I want to integrate it explicitly. I looked up if this had an exact solution, and I got that it is $\frac{\pi^2}{12}$ here: https://www.integral-calculator.com/#expr=x%2F%28e%5Ex%2B1%29&lbound=0&ubound=inf
I thought it could be solved using geometric series, so I tried to turn my integral into something similar:
$$\int_0^{\infty} \frac{x}{e^x+1} dx= \int_0^{\infty} \frac{x}{e^x+1} \frac{e^x-1}{e^x-1} dx=\int_0^{\infty} \frac{x e^x }{e^{2x}-1}dx -\int_0^{\infty} \frac{x}{e^{2x}-1} dx= \int_0^{\infty} \frac{x e^x }{e^{2x}-1}dx -\frac{1}{4}\int_0^{\infty} \frac{x}{e^{x}-1} dx=\int_0^{\infty} \frac{x e^x}{e^{2x}-1} – \frac{1}{4}\frac{\pi^2}{6}$$
Where the second term is easy to solve with geometric series, and it's also defined with the Riemann zeta:
$$\int_0^{\infty} \frac{x}{e^x-1}=\zeta(2)=\frac{\pi^2}{6}$$
I think I can use geometric series also with the other integral, I've tried to solve it this way and I got:
$$\int_0^{\infty}\frac{xe^x}{e^x-1}=\frac{1}{4}\sum_{n=1}^{\infty}\frac{1}{\left(n-\frac{1}{2}\right)^2} $$
And I don't know how to obtain a value from this infinite sum, although if I'm not wrong it should be $\pi^2/2$.

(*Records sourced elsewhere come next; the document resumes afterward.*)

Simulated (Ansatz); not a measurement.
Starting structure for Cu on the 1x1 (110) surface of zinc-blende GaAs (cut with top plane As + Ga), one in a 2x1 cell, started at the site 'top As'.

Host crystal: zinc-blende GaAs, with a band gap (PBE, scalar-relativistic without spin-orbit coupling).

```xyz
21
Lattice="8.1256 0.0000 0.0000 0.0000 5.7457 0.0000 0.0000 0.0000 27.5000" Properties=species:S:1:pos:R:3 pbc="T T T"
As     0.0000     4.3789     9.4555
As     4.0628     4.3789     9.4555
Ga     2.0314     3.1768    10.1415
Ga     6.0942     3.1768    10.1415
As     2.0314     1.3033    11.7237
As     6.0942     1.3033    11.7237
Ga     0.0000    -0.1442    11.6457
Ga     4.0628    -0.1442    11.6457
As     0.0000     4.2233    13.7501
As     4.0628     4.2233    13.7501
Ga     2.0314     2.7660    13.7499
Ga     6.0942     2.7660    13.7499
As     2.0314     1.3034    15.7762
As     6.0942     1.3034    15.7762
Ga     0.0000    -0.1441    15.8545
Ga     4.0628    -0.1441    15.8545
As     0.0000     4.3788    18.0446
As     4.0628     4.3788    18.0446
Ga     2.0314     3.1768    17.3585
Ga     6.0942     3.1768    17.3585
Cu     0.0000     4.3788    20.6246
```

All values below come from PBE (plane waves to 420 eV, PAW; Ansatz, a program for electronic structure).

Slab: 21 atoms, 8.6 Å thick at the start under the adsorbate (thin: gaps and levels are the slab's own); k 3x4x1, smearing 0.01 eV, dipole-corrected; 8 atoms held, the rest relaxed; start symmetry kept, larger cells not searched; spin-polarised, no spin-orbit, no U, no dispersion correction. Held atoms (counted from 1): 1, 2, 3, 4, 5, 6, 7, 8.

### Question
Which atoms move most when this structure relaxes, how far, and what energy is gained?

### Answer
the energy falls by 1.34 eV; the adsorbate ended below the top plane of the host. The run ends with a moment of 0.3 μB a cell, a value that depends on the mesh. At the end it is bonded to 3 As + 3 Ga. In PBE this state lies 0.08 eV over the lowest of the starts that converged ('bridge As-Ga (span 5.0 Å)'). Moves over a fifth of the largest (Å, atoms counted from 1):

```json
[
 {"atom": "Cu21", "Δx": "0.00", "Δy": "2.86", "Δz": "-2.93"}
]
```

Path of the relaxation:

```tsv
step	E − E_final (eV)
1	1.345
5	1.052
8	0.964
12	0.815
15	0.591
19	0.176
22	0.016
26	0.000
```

Anyone knows how to do this? Also, I think I might be looping the loop and there's some easier way to proceed from the beggining, so I'd appreciate another point of view to solve this.
Thanks.
Best Answer
Alternatively, let $t=e^{-x}$ to express the integral as
$$\int_0^{\infty} \frac{x}{e^x+1} dx= - \int_0^1 \frac{\ln t}{1+t}dt \overset{IBP} = \int_0^1 \frac{\ln (1+t)}{t}dt = \frac{\pi^2}{12} $$ where the result Finding $ \int^1_0 \frac{\ln(1+x)}{x}dx$ is used.